R.I.P., NebuAd. But, What If You Had Just Asked For The User's Consent?

NebuAd, the controversial company that had sought to target online ads based on user behavior, is dead, at last.The company's services were actually appealing to some cable companies who act as Internet service providers, such as Charter Communications and Bresnan Communications.

NebuAd, the controversial company that had sought to target online ads based on user behavior, is dead, at last.

The company's services were actually appealing to some cable companies who act as Internet service providers, such as Charter Communications and Bresnan Communications.

But the problem was NebuAd's use of deep packet inspection ... and, as Between The Lines noted last year, proceeding to access and disclose information about the ISP subscribers that was sensitive and personally identifying. But the more trenchant problem was this:

That the intentional interception of the information was done so without the consent of the subscriber.

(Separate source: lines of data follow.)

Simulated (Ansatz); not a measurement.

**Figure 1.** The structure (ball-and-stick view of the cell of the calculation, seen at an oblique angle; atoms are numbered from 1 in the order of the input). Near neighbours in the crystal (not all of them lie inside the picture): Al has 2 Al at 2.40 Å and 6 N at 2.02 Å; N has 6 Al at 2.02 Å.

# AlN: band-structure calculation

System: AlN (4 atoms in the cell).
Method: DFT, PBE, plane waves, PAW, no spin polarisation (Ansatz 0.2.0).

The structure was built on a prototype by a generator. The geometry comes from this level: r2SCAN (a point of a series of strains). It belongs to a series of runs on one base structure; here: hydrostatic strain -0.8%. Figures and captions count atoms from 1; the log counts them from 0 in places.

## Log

FWIW, Google's basic business model is targeting online ads on user behavior. In its case, however, the behavior is all transparent and consensual. You type in "deep packet inspection" into its search box. And Radware buys a position atop the search results that leads you to a white paper on the subject.

There are all sorts of apps that are going to target ads based on your behavior. And why wouldn't you want that? If you're interested in having someone track the sites you visit and the search terms you use, then present you with ads and offers based on the stuff you're interested in -- why not? As long as you know what's going on, as long as the service is open or you sign up for it, fine.

If your service saves consumers time and money, fine. Just ask for their consent. You might just get it.